On Saturday morning, President Donald Trump accused Barack Obama of wiretapping Trump Tower during the election. After Obama denied the allegations in a statement, his former intelligence director decided to double down.

Wiretapping claims

The biggest story to dominate the news cycle in American politics has been what impact Russia had on the 2016 presidential election. In addition, questions remain unanswered about whether or not Russia has current influence in the White House, as Donald Trump continues to deny and deflect from allegations that he is linked to the Kremlin.

Last month, Trump lost his National Security Advisor after retired Gen. Michael Flynn was forced to resign when it was revealed he spoke to Russian officials at the end of last year. In a follow-up, Attorney General Jeff Sessions has been accused of speaking with the ambassador of Russia twice during the election, while failing to disclose the information during his Senate confirmation hearing. As expected, Trump rushed to the defense of his administration, and instead put the blame on Democrats and Barack Obama. As seen on "Meet the Press" on March 5, the Obama team is denying any wrongdoing.

"How low has President Obama gone to tapp my phones during the very sacred election process," Donald Trump wrote as part of his tweet-storm on Saturday.
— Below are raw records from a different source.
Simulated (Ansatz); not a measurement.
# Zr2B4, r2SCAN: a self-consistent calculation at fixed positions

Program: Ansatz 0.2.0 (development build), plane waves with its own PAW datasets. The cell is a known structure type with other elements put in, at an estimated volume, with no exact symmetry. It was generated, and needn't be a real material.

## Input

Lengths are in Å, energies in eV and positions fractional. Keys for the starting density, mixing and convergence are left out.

On Sunday morning, Trump returned to Twitter and trolled the former commander in chief once again, and then later had the White House call for an investigation into the claims in question. However, James Clapper, former director of national intelligence under Obama, denied the allegations during an interview on "Meet the Press."

"There was no such wiretap activity mounted against the president, the president-elect at the time, as a candidate or against his campaign," James Clapper told host Chuck Todd.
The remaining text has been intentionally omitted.